On the Quantum Invariant for the Spherical Seifert Manifold

TL;DR

This paper explores the Witten--Reshetikhin--Turaev SU(2) invariants for spherical Seifert manifolds, expressing them via Eichler integrals of modular forms and analyzing their asymptotic behavior and algebraic connections.

Contribution

It provides a novel expression of WRT invariants in terms of Eichler integrals and links modular forms to polyhedral groups for spherical Seifert manifolds.

Findings

WRT invariants expressed through Eichler integrals of modular forms.

Exact asymptotic expansion derived using nearly modular properties.
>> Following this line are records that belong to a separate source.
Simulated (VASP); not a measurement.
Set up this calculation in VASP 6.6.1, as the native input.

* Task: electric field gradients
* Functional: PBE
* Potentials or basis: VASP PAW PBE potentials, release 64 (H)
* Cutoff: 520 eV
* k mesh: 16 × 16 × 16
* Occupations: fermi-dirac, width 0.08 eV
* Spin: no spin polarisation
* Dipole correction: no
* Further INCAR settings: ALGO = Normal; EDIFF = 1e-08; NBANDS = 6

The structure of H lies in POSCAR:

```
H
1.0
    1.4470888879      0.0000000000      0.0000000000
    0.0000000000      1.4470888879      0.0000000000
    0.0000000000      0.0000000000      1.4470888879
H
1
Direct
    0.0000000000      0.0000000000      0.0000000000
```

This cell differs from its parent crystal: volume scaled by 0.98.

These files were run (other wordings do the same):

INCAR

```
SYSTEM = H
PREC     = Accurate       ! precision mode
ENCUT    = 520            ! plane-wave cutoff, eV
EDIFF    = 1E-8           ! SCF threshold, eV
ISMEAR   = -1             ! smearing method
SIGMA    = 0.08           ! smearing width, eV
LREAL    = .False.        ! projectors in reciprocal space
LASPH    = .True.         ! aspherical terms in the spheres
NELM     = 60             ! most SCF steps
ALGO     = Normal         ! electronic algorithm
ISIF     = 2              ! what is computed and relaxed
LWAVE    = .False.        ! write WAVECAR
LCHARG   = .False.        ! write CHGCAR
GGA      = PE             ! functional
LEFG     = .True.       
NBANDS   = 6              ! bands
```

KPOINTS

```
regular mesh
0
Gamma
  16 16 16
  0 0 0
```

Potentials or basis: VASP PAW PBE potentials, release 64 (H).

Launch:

Connection established between modular forms and polyhedral group equations.

Abstract

We study the Witten--Reshetikhin--Turaev SU(2) invariant for the Seifert manifold $S^3/\Gamma$ where $\Gamma$ is a finite subgroup of SU(2). We show that the WRT invariants can be written in terms of the Eichler integral of the modular forms with half-integral weight, and we give an exact asymptotic expansion of the invariants by use of the nearly modular property of the Eichler integral. We further discuss that those modular forms have a direct connection with the polyhedral group by showing that the invariant polynomials of modular forms satisfy the polyhedral equations associated to $\Gamma$.